They're probably a little low, but let's just say that they're relatively valid.
And what these are is the alleged extent of under-the-table commerce in OECD countries.
So in Switzerland, 7.5% of the gross national product is completely under the table.
And that means, of course, you're breaking the law and you're forgoing any legal recourse.
And this goes all the way up to, I guess, the United Kingdom, 13.5%.
The U.S., 8.5%.
Canada, the broadcast center of Freedom Aid Radio, 14.5%.
Denmark, Norway, and Sweden, 18, 19, and 19%.
Spain, 23%.
Hungary, 28%.
Greece! 31%.
Well, Greece has a very historical lack of respect for this sort of stuff.
So 31%. We'll talk about sort of what that means in a moment.
I'm going to read a little bit from this article.
This is from the Toronto Star, which is available at thestar.com in case you want to read along.

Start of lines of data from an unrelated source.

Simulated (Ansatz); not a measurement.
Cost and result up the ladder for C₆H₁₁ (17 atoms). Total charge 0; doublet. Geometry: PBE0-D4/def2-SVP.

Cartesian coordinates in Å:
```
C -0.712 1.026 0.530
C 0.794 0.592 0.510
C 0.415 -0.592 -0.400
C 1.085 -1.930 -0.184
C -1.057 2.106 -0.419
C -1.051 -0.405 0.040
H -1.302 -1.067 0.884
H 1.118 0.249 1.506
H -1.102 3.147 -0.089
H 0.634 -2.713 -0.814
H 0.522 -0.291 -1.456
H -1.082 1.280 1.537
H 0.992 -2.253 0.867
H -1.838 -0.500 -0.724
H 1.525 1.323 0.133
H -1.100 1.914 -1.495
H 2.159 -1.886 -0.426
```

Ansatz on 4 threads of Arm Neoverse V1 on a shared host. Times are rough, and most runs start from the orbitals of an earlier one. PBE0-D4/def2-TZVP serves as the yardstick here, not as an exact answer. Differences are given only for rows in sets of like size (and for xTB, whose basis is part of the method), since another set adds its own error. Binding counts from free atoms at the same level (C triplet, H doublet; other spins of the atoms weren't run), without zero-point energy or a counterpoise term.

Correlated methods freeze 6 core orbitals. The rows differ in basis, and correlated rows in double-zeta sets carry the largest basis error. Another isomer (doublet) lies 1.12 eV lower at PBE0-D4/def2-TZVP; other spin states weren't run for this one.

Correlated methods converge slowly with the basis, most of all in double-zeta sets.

When the GST was brought in in 1991, the GST is a much-hated tax up here.
It's 7% on goods and services, and it replaced a manufacturer's tax of 10%.
And there was a nasty recession going on.
They brought in the GST. When the GST was introduced, it pushed about 2% of Canada's economy into the underground, or $21 billion.
Of course, construction and things like that are pretty big.
And in the first five years after it was introduced, about 95% of clients asked for all cash deals.
Now, that is a very, very, very important fact.
And this guy says it was like everyone you could imagine under the sun.
But this is a very important thing when people look at the question of law and order and contracts and so on.
I think it's absolutely essential that people understand that without the state, like people say, well, without the state, there'd be anarchy!
Yay! But the bad kind of anarchy, right?
The anarchy that seems to have, I don't know, puppies have swastikas carved in their foreheads or something.
But the important thing is you've got to get people out of the propaganda and into the real world.
This is the same thing that the early scientists had to do with those who believed in stuff like alchemy and gods and goblins and so on.
Witches. Get people out of the propaganda.
Get people out of the life of the mind, or the death of the mind, if it's disconnected from reality, and get them into the facts.
Get them into the facts.
The only cure for statism is facts.
The only cure for fantasy is fact.
And this, to me, is quite, quite, quite fascinating.
On many levels.
The first... Well, of course, the natural question to ask people would be to say, do you think that Greece...
Is a horrible, civil war-raging, you know, massive mafia kind of shoot-em-in-the-streets prohibition anarchistic nightmare?
And people would say, no, I mean, maybe Sicily a little, but Greece?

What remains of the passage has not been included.